Lakeland Industries, Inc. and Subsidiaries
NOTES TO CONDENSED CONSOLIDATED FINANCIAL STATEMENTS
(UNAUDITED)
Foreign Operations and Foreign Currency Translation
The Company maintains manufacturing operations in
Mexico, India, Argentina, Vietnam and the People’s Republic
of China and can access independent contractors in China, Vietnam,
Argentina and Mexico. It also maintains sales and distribution
entities located in India, Canada, the U.K., Chile, China,
Argentina, Russia, Kazakhstan, Uruguay, Australia, and Mexico. The
Company is vulnerable to currency risks in these countries.
The functional currency for the United Kingdom subsidiary is the
Euro; the trading company in China, the RMB; the Russian operation,
the Russian Ruble, and the Kazakhstan operation the Kazakhstan
Tenge. All other operations have the US dollar as its functional
currency.
Pursuant to US GAAP, assets and liabilities of the
Company’s foreign operations with functional currencies,
other than the US dollar, are translated at the exchange rate in
effect at the balance sheet date, while revenues and expenses are
translated at average rates prevailing during the periods.
Translation adjustments are reported in accumulated other
comprehensive loss, a separate component of stockholders’
equity. Cash flows are also translated at average translation rates
for the periods, therefore, amounts reported on the consolidated
statement of cash flows will not necessarily agree with changes in
the corresponding balances on the consolidated balance sheet.
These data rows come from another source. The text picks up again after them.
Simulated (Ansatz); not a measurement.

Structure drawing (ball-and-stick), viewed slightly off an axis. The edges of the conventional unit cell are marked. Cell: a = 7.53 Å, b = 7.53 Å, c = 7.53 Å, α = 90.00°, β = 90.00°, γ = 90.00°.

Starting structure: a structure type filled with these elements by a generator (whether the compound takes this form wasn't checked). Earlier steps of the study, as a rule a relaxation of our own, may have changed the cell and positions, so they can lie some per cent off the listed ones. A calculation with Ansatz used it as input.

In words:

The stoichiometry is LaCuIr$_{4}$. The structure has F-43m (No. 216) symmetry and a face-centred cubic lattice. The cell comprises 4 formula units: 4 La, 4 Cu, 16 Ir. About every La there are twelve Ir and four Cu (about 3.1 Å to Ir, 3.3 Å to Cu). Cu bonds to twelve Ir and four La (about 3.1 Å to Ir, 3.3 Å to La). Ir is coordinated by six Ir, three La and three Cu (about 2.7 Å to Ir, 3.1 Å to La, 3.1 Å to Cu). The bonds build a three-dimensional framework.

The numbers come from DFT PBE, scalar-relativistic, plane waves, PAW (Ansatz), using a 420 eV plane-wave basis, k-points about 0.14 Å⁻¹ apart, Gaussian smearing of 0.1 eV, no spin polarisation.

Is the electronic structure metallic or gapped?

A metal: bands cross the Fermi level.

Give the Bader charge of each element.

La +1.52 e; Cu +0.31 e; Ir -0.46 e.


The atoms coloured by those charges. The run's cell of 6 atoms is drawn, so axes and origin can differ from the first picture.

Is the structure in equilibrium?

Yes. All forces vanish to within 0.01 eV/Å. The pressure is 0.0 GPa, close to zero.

Transaction gains and losses that arise from exchange rate
fluctuations on transactions denominated in a currency other than
the functional currency are included in the results of operations
as incurred. Foreign currency
transaction gains (losses) included in net income for the three
months ended July 31, 2019 and 2018 was approximately $0.1 million
and $(0.4) million and for the six months ended July 31, 2019 and
2018 was approximately $0.2 million and $(0.7) million,
respectively.
Fair Value of Financial Instruments
US GAAP
defines fair value, provides guidance for measuring fair value and
requires certain disclosures utilizing a fair value hierarchy which
is categorized into three levels based on the inputs to the
valuation techniques used to measure fair value.
The
following is a brief description of those three
levels:
Level
1: Observable inputs such as quoted prices
(unadjusted) in active markets for identical assets or
liabilities.
Level
2: Inputs other than quoted prices that are
observable for the asset or liability, either directly or
indirectly. These include quoted prices for similar assets or
liabilities in active markets and quoted prices for identical or
similar assets or liabilities in markets that are not
active.
Level
3: Unobservable inputs that reflect
management’s own assumptions.
The
financial instruments of the Company classified as current assets
or liabilities, including cash and cash equivalents, accounts
receivable, short-term borrowings, borrowings under revolving
credit facility, accounts payable and accrued expenses, are
recorded at carrying value, which approximates fair value based on
the short-term nature of these instruments.
The
Company believes that the fair values of its long-term debt
approximates its carrying value based on the effective interest
rate compared to the current market rate available to the
Company.
Earnings Per Share
Basic
earnings per share are based on the weighted average number of
common shares outstanding without consideration of common stock
equivalents. Diluted earnings per share are based on the weighted
average number of common shares and common stock equivalents. The
diluted earnings per share calculation takes into account unvested
restricted shares and the shares that may be issued upon exercise
of stock options, reduced by shares that may be repurchased with
the funds received from the exercise, based on the average price
during the fiscal period. Potentially dilutive securities are
excluded from the computation of diluted loss per share since their
effect would be antidilutive.
Lakeland Industries, Inc. and Subsidiaries
NOTES TO CONDENSED CONSOLIDATED FINANCIAL STATEMENTS
(UNAUDITED)
Reclassifications
Certain
reclassifications have been made to the prior period statement of
cash flows as it relates to accounts payable and other accrued
expenses to conform to the current period presentation. These
reclassifications have no effect on the accompanying unaudited
condensed consolidated financial statements.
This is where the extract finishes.